## Original Question:

Model cars (of the Dinky Toy type) are on a scale of 1/43. 43 is a prime number. Who chose that scale? Why not 1/50 or 1/40? Is it related to the Imperial system of measures? How?

## Some partial answers:

Frode Tennebø sent me several links with extra info: it seems that the scale for model cars was taken from that of model railways so they would fit together. It's interesting and no doubt true, but it just moves the question one level further back in history: why 1/43 for model railways? To answer that, Frode sent these interesting links: O-scale and Model railway.

Yves Vanwetswinkel sent a link to a model railway site (in Dutch) where you can find a scale of 7mm to 1 foot. That's almost 1/43, but again it just displaces the question: who came up with using 7mm for one foot?

Dominik Buss found what is to me the most convincing history on a German model railway site where the story goes roughly as follows:

The original track width of 4'8.5" came from an old mining railway of 4'8", widened by 0.5" to manage going around bends (an interesting trick, explained elsewhere). The real track is then 56.5" wide. Making a model railway and choosing a model track width of 5" gave a scale of 5/56.5 = 1/11.3. With better machinery the models could be made smaller and smaller, choosing a model track of 2", then 1.75" and finally 1.25" would give a scale of 1/45.2

Note that apparently it was considered important that the model track width was a simple number, not the scale! The strange part of the explanation is that 1/45.2 was too difficult and choosing 7mm for a foot was considered the best way of calculating the reductions.

But I still find that amazing! Quite clearly reducing measures requires calculation and that happens in decimal. By the time high-precision tools became widely available, the inch had been divided into decimal parts (1/1000th or "mil") to allow for easier calculations. So I still don't understand why 7mm or, more important, why the track width was considered more important than the scale.

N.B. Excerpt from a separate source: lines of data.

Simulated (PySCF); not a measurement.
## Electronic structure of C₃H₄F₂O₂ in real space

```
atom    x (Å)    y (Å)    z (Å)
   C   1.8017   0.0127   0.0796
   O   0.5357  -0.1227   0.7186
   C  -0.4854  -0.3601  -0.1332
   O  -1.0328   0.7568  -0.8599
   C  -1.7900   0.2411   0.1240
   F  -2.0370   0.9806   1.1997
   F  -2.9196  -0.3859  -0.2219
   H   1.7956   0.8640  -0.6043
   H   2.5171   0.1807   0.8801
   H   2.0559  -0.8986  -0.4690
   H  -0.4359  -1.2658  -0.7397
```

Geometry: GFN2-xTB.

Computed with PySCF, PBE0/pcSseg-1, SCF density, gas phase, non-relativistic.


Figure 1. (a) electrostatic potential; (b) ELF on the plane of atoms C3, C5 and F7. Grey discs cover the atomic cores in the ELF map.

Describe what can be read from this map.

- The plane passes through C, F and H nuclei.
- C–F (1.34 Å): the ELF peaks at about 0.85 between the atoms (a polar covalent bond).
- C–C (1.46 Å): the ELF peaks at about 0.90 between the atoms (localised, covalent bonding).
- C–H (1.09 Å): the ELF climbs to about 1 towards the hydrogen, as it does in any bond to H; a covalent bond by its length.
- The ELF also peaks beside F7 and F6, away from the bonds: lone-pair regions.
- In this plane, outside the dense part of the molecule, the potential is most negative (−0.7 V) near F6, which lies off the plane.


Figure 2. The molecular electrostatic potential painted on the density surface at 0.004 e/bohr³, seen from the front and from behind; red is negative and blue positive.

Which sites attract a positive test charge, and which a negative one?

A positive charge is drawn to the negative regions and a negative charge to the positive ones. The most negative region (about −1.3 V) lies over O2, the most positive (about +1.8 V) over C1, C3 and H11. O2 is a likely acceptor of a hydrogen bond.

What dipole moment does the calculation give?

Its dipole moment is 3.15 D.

The first models were at scale 1/6 or 1/8. Those would be easy scales in the Imperial system of measures. 1/12 also, 1 inch to the foot. But 7mm? Or 1 inch to the track?

Once a manufacturer has success with a product, the scale becomes fixed because of compatibility, and from that point on all other manufacturers are almost obliged to follow. That explains why we are stuck with 1/43 and HO, but not how it came into being.

Maybe it was just some bad choice someone made?